Orange is the contrasting color of blue and is highly visible against a blue sky. Water in glaciers takes blue tones because the water molecule tends to absorb red wavelengths this means that orange is also very contrasting against the snow, ice and water and it is therefore widely used for emergencies and safety. Orange lights are very good choices for air, sea and snow signaling.

Orange can be seen as a combination of red and yellow, it throws further than red but less than yellow and at the same time it protects night vision a lot better than yellow but worst than red.

Using an orange led, yellows and most tones of orange will be invisible, the other colors will be fine.

Green LEDs (turquoise as a softer green included)

Between 520 and 570nm of the spectrum we can find the color we call "green"

Being in the middle of the spectrum green is the color that the eyes distinguish better, Night vision googles display the images in green because the human eye is very good to detect different shades of green, this makes green a nice general use color since you can detect all the shades and differentiate objects quite well under green light.

Green is an excellent color for signaling, emergency lights, strobes and markers. Due to the problems mentioned with red lights you will see many articles referring to green as the "new red" for preserving night vision. The fact is that any color can be used for night vision it just changes the intensity that can be used, if you want to use green and preserve night vision you need to use less intensity than with red. So what really matters for night vision is the combination of color and intensity at equal intensity red is the better color, green is in the middle and blue is the worst one.

Under a green light most colors are usually visible as different shades of green, even greens this means that green is a good color to read charts or maps at night. Remember that human eyes can detect many many shades of green so you will be able to ready charts and maps with good accuracy under green light.

The green light will make all the colors appear in the same tone the best colors to contrast with others under a green led are yellow and teal.

Some turquoise LEDs will result invisible to IR night vision equipment so they are good for stealth operations where you don't want to be spotted by night vision equipment.
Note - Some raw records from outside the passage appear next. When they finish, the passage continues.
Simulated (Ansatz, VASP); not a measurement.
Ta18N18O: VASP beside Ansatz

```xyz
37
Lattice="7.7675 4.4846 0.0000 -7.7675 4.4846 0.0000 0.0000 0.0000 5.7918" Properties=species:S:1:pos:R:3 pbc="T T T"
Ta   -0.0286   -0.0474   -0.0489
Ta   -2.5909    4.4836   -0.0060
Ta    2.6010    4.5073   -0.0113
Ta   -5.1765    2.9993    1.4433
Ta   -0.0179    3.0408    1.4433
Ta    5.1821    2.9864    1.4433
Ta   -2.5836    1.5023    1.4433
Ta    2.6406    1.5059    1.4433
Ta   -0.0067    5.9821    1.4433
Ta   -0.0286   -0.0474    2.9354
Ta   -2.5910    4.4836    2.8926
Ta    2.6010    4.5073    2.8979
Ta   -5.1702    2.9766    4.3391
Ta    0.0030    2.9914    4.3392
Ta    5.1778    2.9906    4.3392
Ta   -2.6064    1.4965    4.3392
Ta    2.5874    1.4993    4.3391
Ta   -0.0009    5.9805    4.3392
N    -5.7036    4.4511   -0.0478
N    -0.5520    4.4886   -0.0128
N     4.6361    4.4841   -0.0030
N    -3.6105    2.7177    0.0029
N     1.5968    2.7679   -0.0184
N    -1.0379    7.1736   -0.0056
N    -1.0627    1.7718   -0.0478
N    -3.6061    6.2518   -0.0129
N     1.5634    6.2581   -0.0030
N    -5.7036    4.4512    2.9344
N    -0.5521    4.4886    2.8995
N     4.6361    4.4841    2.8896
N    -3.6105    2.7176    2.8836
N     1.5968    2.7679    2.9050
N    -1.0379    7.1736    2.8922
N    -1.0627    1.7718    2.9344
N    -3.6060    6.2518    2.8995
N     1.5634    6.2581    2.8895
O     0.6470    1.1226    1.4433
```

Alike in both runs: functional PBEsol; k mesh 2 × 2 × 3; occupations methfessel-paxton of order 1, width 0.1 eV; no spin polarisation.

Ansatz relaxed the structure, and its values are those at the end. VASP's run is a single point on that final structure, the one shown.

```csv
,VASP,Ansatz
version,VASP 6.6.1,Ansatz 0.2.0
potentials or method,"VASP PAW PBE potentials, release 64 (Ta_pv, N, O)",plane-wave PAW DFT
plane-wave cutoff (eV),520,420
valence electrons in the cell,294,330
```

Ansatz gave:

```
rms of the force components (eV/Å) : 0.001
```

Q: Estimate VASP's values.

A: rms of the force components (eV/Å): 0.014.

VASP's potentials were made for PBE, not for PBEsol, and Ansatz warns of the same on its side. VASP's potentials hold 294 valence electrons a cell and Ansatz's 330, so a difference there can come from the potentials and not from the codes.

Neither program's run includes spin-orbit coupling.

The complimentary color of green is red, green lights are perfect for red background since red is the color that most contrast offers under green light.

Being in the middle of the spectrum green is a very good general purpose color and the best option for attracting attention and signaling since it is the color that the eyes see better.

Blue LEDs

Blue is between 440 and 490nm in the visible spectrum

Blue is near the end of the spectrum it is one of the color that most affects the eyes blue is the first color that can be slightly dangerous for vision, it is under discussion but some scientists say that long exposure to blue lights will damage the eyes in the long term. Some people report that exposure to blue LEDs causes headaches, this is not scientifically demonstrated but is certainly a fact to consider when choosing your LED color.

Blue LEDs are frequently used to track blood traces or detect blood since blood is very reflective to blue light, some materials might be slightly fluorescent under blue light. Blue light is usually less invasive to animals like deers that have less blue receptors in their eyes than humans that is why blue lights are used by hunters to illuminate their prays without disturbing them as with a bright white flashlight.

Under blue light colors will appear to be the same tone, fluorescent yellow as the color used in text highlighters can be used as a very very noticeable different color.

Blue is a very good color to see contrasts, a blue light is a good idea when you have lost some small object and need to look for it since it will increase the contrast between the object and the floor.

Blue is the color that most affects adaptation to dark vision only very very dim LEDs can be used in the darkness without risking losing the adaptation to the night.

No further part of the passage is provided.